Blippar launches indoor visual positioning system to anchor AR
Employing machine vision to recognize mapped objects, the company says it can determine which way a user is looking and can calculate positioning down to a centimeter.
If augmented reality (AR) is going to offer a reliable overlay for physical reality, it needs to be anchored into place.
In many cases, GPS positioning is employed to tether a Pokémon object or whatever to a particular physical spot. But GPS positioning can be off by several meters, and indoor reception makes it an iffy proposition for retailers.
Now, AR/computer vision firm Blippar is out with an indoor version of its urban visual positioning, offering what it says is a more reliable tether for AR than other indoor systems. The company, based in New York City and London, says it is the first to provide “an easy and end-to-end solution” to the problem of anchoring AR.
Released in the summer of last year, its outdoor visual positioning actually maps an entire urban area — from a city block to a full city — so that the layout and images of streets, buildings, and even street mailboxes, are stored in a database.
Then, computer vision is employed through the camera of a user’s mobile device to identify a building or other outdoor object, and the platform can look up the object and immediately place where the user is and which way she is looking.
Co-founder and CEO Ambarish Mitra told me his company has mapped San Francisco and much of the nearby South Bay area, as well as London. An AR City app can provide a user with overlaid maps, navigation or other AR components for the mapped territory, or the application components can be embedded into other apps.

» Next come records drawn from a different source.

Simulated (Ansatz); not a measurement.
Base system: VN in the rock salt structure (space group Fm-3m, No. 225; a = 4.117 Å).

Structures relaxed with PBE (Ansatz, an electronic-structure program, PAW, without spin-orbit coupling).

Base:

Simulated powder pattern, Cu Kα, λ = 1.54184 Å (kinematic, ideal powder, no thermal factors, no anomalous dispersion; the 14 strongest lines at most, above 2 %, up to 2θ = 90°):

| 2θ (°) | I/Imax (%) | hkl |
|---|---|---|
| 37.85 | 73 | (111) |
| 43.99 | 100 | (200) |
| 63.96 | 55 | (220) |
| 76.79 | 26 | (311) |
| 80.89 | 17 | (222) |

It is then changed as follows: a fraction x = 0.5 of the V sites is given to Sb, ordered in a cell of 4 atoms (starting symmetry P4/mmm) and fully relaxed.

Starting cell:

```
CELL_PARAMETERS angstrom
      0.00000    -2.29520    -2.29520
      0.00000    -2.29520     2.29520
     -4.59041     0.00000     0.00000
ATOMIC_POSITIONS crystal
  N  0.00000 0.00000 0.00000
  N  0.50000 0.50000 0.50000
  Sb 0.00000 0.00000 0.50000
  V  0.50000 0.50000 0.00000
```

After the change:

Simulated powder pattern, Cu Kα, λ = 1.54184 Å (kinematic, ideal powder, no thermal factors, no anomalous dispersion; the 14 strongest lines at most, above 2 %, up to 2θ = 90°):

Blippar also employs GPS for outdoor spaces, and Mitra said the outdoor visual mapping was done as a demonstration. Currently, there are no plans to map other outdoor spaces unless there is a project to do so.
The similar indoor positioning system, he said, only needs a few distinctive visual elements — like posters, paintings or aisle signs — plus floor plans or architectural CAD elements. Depending on the available data, the company says the resolution can range from a couple of meters to a centimeter.
The system can also work offline, since the database of navigational space and reference items can be embedded into the app.
The company suggests a wide range of potential environments for this platform, including retail stores, supermarkets, airports, shopping malls or stadiums. Use cases include AR menus floating in front of restaurants in shopping malls, reviews or product info hovering over products on shelves, treasure hunts or a virtual guide for tourists.
Mitra said that one of the world’s largest retailers, which he declined to name, is backing a Blippar project to provide “a constant sense of discovery” in its stores. Applications will include what he describes as “a cross-pollination of offers,” 3D content, labels and recommendation engines, and the effort is expected to launch by end of this year or the beginning of 2019.
Head of Computer Vision Luca Delpero noted that this new indoor visual positioning system picks up the mission of indoor positioning for virtual content from QR codes and beacons but adds a higher resolution, a more complete mapping and such capabilities as knowing which direction the user is facing.
He noted that some museums are using a system for adding additional content over their artwork based on their location. Google is also coming out with AR features for Google Maps, and Apple has launched an indoor mapping system. But Blippar says it is the first to combine mapping of indoor spaces via computer vision with AR for navigational and commercial purposes.